The “proud” people of Kachin continue to express their determination to defend their land, as Sky News uncovers evidence another ethnic group is being targeted in Myanmar.
Here, producer and cameraman Neville Lazarus offers exclusive insight into the hard-to-access northern state and those fighting to defend it.
It took some time to get all the arrangements worked out on this story. As a producer one does have to have patience – and heaps of it.
Getting into the Kachin state now is pretty difficult. The Burmese military is attacking from all sides. They have also been able to stop access, not only to journalists, but even local and international aid agencies.
Since the beginning of this year, the Burmese military has upped its bombing campaign in different parts of Kachin state.
They want the Kachin Independent Organisation (KIO) to sign a peace treaty and subsequently disband the Kachin Independent Army (KIA).
Multiple sources told us how villages were being bombed and burnt, very similar to the Rohingya community in Rakhine state.
The Kachin people were fleeing and hiding in the jungles. They said the government of Myanmar have refused to give aid agencies access to them.
After months of negotiations by the church, some aid finally reached the hundreds of displaced.
They have also been prevented from travelling to areas that are under the KIO and are now in camps guarded by the Myanmar military.
We began negotiations with our sources and it took time for both us and the Kachin organisers to trust each other. They did background checks on Sky, Alex Crawford and I, while we did ours.
The difficulty for us was getting access to Kachin state. The Burmese military had cut this northern sliver of land, which borders China in the North and India in the West.
Our contacts would take us in using a network of backdoor routes and draw up another plan for our way out of Myanmar.
It had to be done in absolute secrecy as the Myanmar government does not want journalists in this part of the country and does their utmost to keep reporters away.
This was one of the most difficult parts of the trip.
After many hours of driving, including changing vehicles and drivers, we finally reached Laiza, the de-facto capital of Kachin state and the location of headquarters of the KIO and the KIA.
There was a palpable sense of insecurity in this small town since the Burmese military has shelled its population in the past.
Moreover, the Kachin army has lost some strategic mountain tops from where Burmese guns overlook the town. People we spoke to feel scared and are ready to leave town if the conflict starts there.
Kachin soldiers could be seen patrolling everywhere. On motorbikes with their AK’s slung over the shoulders, on the back of 4x4s. Motorbikes seem to be the best mode of transport in this mountainous terrain.
On one of our foot patrols, which lasted seven hours up and down mountains, I was exhausted filming these young men who hardly broke into a sweat. I come from Delhi where the temperature is 45C (113F) right now and I was sweating buckets.
One of our cameras stopped functioning – probably because of the moisture. As a cameraman you will be very worried if the most important part of your kit stops working.

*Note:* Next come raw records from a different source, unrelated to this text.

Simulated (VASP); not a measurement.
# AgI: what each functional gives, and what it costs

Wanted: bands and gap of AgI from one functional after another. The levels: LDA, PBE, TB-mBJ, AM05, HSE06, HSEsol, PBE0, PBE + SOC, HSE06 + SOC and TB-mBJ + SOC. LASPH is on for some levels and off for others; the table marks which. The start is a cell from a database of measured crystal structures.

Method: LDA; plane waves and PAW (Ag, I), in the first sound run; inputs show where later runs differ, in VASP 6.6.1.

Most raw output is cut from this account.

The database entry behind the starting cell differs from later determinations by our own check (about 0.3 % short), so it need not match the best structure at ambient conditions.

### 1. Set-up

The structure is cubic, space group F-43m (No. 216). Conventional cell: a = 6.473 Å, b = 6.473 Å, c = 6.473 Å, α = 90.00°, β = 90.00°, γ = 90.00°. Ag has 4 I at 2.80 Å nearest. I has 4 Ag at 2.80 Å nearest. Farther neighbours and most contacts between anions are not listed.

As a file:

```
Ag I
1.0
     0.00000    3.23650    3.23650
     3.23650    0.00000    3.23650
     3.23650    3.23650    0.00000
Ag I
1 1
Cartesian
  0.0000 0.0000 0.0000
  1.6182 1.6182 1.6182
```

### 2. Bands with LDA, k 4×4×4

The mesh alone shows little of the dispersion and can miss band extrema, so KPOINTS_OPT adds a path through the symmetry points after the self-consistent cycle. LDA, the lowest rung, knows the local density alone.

The soldiers then set up their camp – a night shelter made out of bamboo and leaves. The makeshift kitchens were made and dinner cooked.
The endurance test came later that night when we went on a night patrol. We climbed almost vertically up a mountain in total darkness. I slipped and fell many times while filming.
The Kachins are proud people. They are determined to defend their land, culture and religion until the last man.